Summing infinite series and relation to asymptotics (in computer science, graph theory etc( I am quite new to theoretical computer science, but have studied graph theory before. Recently, I started thinking about why most asymptotic threshold functions and expressions of computational complexity etc are 'nice' functions of exponential, logarithms, and integer or fractional powers of n.
For instance, the threshold function for connectivity or Hamiltonicity in graph theory is $p^* (n) = \frac{log(n)}{n}$. [A (weak) threshold function $p^*(n)$ for a graph property $\mathcal{P}$) is defined as being such that, if $G_{n,p}$ is a random graph on n vertices with each edge inserted with a probability $p$, then as $n\rightarrow \infty$, the probability that $G_{n,p}$ is in $\mathcal{P}$ (has the property) tends to 0 if $\frac{p}{p^*} \rightarrow 0$ and tends to 1 is $\frac{p}{p^*} \rightarrow \infty$. The threshold for Hamiltonicity may be sharp in which case there are constants such that $\frac{p}{p^*} <c$ or $>C$ is enough for the two regimes of probability limits, but I have to check this).
The thing is, exponentials, integer/fractional powers of n, and logarithms keep cropping up, and I am trying to gain intuition as to why this is the case. I am yet to see a complexity going as transcendental or generally irrational powers of n, or something else.
I have tried to think about this in terms of power series expansions. Of course, this would only give you integer powers of n. Thinking about combinations and permutations of n objects may be some motivation as to why we generally only need integer powers of n.
But still why only expoenetials and logairthms? Why not some more exotic function with convergent power series, or something without a power series in integer powers of n?
Could it be that one can build up all power series using suitable combinations of logairthms, exponentials and polynomials?
 A: The reason why you haven't encountered irrational powers of $n$ is the following zero-one law (due to Shelah and Spencer, and quoted from Theorem 10.4.2 of Alon and Spencer's Probabilistic Method):

For any irrational $\alpha$, $0 < \alpha < 1$, setting $p = p(n) = n^{-\alpha}$, and for any first-order $A$, $$\lim_{n \to \infty} \Pr[G(n,p) \models A] = 0 \text{ or } 1.$$

Why is this bad news for thresholds? Well, it's generally going to be the case that if a property holds w.h.p. for $p \gg p^*$, and does not hold w.h.p. for $p \ll p^*$, then it's going to do something intermediate at $p^*$. Conversely, if the limit is $0$ or $1$ at $p$, then $p$ is not a threshold.
Of course, not all graph properties we care about are first-order. But many of them are, and many others happen at the same time as first-order properties (for example, the random graph becomes connected at the same time as it loses the last isolated vertex).
Any rational power of $n$ (in a reasonable range) is the threshold for some subgraph appearing in $G(n,p)$, so this tells the complete story for powers of $n$. (Key to the proof of the theorem above is the fact that with respect $p = n^{-\alpha}$, every subgraph is either "sparse" and has $\frac{v}{e} > \alpha$ or "dense" and has $\frac{v}{e} < \alpha$. For a nice enough subgraph, this tells us that there's either none of it or lots of it in $G(n,p)$, respectively.)

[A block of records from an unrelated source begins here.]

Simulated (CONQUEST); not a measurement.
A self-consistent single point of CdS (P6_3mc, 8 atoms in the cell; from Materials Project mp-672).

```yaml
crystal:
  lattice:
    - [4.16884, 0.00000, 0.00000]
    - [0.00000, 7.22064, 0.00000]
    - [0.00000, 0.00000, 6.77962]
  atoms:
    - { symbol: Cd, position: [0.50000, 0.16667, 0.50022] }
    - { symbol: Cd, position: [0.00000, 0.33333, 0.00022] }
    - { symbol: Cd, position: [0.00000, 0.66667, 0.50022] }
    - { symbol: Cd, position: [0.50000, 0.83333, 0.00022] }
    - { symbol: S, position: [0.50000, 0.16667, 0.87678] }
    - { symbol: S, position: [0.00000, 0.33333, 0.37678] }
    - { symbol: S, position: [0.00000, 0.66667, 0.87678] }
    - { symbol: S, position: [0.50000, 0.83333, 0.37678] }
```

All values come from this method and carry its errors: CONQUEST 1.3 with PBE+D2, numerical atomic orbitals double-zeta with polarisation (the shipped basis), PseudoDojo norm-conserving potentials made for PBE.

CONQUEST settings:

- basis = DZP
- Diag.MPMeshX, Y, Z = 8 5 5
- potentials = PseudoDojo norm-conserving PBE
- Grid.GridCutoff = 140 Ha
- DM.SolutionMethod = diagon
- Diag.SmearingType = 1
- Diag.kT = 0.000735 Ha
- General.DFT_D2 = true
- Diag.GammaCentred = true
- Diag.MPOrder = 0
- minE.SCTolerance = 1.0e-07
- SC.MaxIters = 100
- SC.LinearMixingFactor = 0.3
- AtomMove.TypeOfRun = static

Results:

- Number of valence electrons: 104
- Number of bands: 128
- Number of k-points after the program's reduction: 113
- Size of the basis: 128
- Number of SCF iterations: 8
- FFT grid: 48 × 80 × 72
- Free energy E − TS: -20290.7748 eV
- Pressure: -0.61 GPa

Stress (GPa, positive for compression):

On top of this, we get logarithmic factors because of the Poisson distribution. In general, the default behavior to expect from a discrete random variable $X = X(n)$ as $n \to \infty$ is:

*

*$\mathbb E[X] \to 0$ and so $X = 0$ w.h.p., or

*$\mathbb E[X] \to c$ for some constant $c>0$ and $X$ converges to a $\text{Poisson}(c)$ distribution, or

*$\mathbb E[X] \to \infty$ and $X \sim \mathbb E[X]$ w.h.p. (maybe with a normal distribution on the appropriate scale).

Of course, these don't always happen, but they're what usually happens.
Anyway, if $X \sim \text{Poisson}(c)$ in the limit, then $\Pr[X=0] \to e^{-c}$, which gives us exponential functions; when we want this probability to annihilate a power of $n$, we want $\mathbb E[X] \sim k \log n$ instead, which gives us logarithms.